One on one... Dr Ray Bobrownicki
It’s probably not much of a surprise for those who know me; Back to the Future for the win here.
One moment that changed the course of my career
Ivy League track and field championships in 2006. It can be difficult for those that haven’t experienced US university sports to understand, but conference championships such as this can come with considerable pressure and expectations. I began to realise that it wasn’t just how well athletes prepared physically, technically, and tactically for these championships, but there was a psychological side that wasn’t getting as much attention. Consequently, I became fascinated by the mental factors that influence performance, which led to postgraduate study and a career in performance psychology.
One lesson learnt
When wearing a suit and tie, don’t assume you can move in the same way as you can in your normal clothes or sports kit. As a fairly athletic youngster, I could do backflips and jump over all sorts of things and, because of this, I tried to pull off a backflip at a high school dance while in the centre of a dance circle. The suit jacket, dress shirt, and trousers just didn’t allow me to hit my usual positions in the air though and it slowed my rotation. The landing wasn’t completely disastrous, but this is probably the first time in nearly 20 years I’m publicly acknowledging the incident…
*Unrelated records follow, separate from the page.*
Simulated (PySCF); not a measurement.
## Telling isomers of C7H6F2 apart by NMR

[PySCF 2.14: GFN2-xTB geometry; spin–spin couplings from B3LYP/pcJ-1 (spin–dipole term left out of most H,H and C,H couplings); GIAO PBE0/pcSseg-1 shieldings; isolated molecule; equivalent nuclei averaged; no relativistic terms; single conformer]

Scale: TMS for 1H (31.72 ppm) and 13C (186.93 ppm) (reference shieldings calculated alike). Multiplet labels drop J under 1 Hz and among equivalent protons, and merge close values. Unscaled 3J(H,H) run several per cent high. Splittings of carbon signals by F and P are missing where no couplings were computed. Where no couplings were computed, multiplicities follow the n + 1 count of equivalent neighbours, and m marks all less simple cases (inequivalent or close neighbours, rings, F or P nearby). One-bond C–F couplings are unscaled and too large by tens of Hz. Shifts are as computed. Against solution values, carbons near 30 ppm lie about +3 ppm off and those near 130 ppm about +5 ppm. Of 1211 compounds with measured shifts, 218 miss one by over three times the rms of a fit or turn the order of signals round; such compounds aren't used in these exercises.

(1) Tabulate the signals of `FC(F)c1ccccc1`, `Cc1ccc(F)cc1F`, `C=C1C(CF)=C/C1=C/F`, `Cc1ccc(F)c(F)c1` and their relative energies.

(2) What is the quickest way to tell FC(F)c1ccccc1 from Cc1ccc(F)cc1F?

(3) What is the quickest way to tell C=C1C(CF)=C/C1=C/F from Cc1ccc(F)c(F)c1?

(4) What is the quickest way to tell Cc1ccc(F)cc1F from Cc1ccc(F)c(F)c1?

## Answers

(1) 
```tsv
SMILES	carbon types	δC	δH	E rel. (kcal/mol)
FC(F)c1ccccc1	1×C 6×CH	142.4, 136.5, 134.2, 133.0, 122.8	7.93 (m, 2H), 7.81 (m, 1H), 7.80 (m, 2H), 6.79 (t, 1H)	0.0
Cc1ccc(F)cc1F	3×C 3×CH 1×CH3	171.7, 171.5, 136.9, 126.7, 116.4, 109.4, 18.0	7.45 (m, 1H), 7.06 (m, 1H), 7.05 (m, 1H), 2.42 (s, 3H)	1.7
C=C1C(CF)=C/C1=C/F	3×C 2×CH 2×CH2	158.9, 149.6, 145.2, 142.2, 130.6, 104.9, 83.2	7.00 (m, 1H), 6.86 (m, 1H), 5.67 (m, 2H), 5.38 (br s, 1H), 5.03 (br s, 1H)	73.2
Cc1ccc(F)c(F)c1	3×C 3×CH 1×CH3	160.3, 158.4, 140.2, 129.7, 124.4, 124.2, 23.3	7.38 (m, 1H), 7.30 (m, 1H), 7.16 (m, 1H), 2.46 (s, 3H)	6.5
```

One thing I couldn’t do without
If we are talking objects rather than people, I’m probably choosing my film cameras (of both still photography and motion picture varieties). I have a range of decades-old cameras that I use regularly for shooting photographs and movie footage. If I had to actually narrow it down to just one of those though, I’m not sure I could do it…
One thing psychologists could do better
As a Chartered Psychologist, athletics coach, and former athlete, I think there is an important relationship between scholarship and application. As part of this, I think it is critical for researchers in sport and performance psychology to consider how their research impacts and links to real-world practice and performance (e.g. answering questions that are meaningful to coaches and performers, using experimental and comparison groups that are representative of real-world sport, etc.). In some recent research, particularly relating to motor learning and control, I think these links have been tenuous. As Professor Dave Collins put it in his keynote presentation to the Division of Sport and Exercise Psychology in 2008, we need to ensure we are doing psychology for sport rather than through sport.
Those who know me would expect a song from the 1980s and I am not going to disappoint. I will go with Everybody Wants to Rule the World by Tears for Fears for listening. I do like to play Patrice Rushen’s Forget Me Nots terribly on my bass guitar though.
One alternative career path
I enjoy creative endeavours such as photography, movie making, drawing, and bass playing, but I (1) probably didn’t have the confidence to pursue some of these when I was much younger and/or (2) didn’t even know that I had an interest in some of these until I was older. Knowing what I know now, I would have certainly considered pursuing photography or film making, although I’m not sure I definitely would have chosen any of these as a profession in the end. One thing is for certain, if I had found some of these interests earlier, my travel photographs/videos from before 2013 would be much improved!
One proud moment
In 2014, my wife signed up to do the 20+ mile Kiltwalk from Glasgow to Balloch on the shores of Loch Lomond with a friend to raise money for charity. Just before the start of the walk though, her friend had to pull out and I couldn’t step in because of Commonwealth Games preparations. Undeterred, she still took on the challenge and completed the walk by herself, meeting new people along the way. I was proud and impressed when I was there to greet her at the finish.
One language I’d like to learn
I’ve been studying Japanese in between all of the other things that I do, but my listening and speaking skills require serious work. I can speak and read very basic Japanese, but would like to be able to progress to more advanced conversations at some point.